CA32311 - IBA: Qualifying trade: Meaning of retail shop

The meaning of retail shop was considered in the case of Kilmarnock Equitable Co-operative Society Ltd. v CIR 42TC675. Kilmarnock’s business included selling coal in paper bags, both retail and wholesale. It constructed a building in which it screened and packed the coal and claimed IBA on the grounds that goods were subjected to a process in it. The company’s claim succeeded. In that case Lord Cameron said the purposes of a retail shop are to enable the public to resort to a place where they may see and purchase goods or materials by retail and to serve as a place of exhibition and sale of a shopkeeper’s wares.

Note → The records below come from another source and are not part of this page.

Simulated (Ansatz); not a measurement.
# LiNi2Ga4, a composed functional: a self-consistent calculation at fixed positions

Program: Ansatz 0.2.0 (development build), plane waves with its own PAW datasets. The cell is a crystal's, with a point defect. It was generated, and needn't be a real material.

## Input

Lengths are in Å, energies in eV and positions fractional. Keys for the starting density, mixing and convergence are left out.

The meaning of shop was also considered in various rating cases. Those cases established that premises to which the public has access for the purposes of having wants supplied or particular services rendered are shops. This means that a building does not have to be premises where goods are sold over the counter to be a shop. For example, buildings occupied by laundrettes, banks, undertakers, jobbing builders and shoe repairers are shops. Trade customers are not the public and so a building that serves only trade customers is not a retail shop. A wholesaler’s premises are not a retail shop if all the customers are trade customers. If, however, the public are allowed to shop at a wholesaler’s premises it will be a retail shop even if most of the customers are trade customers.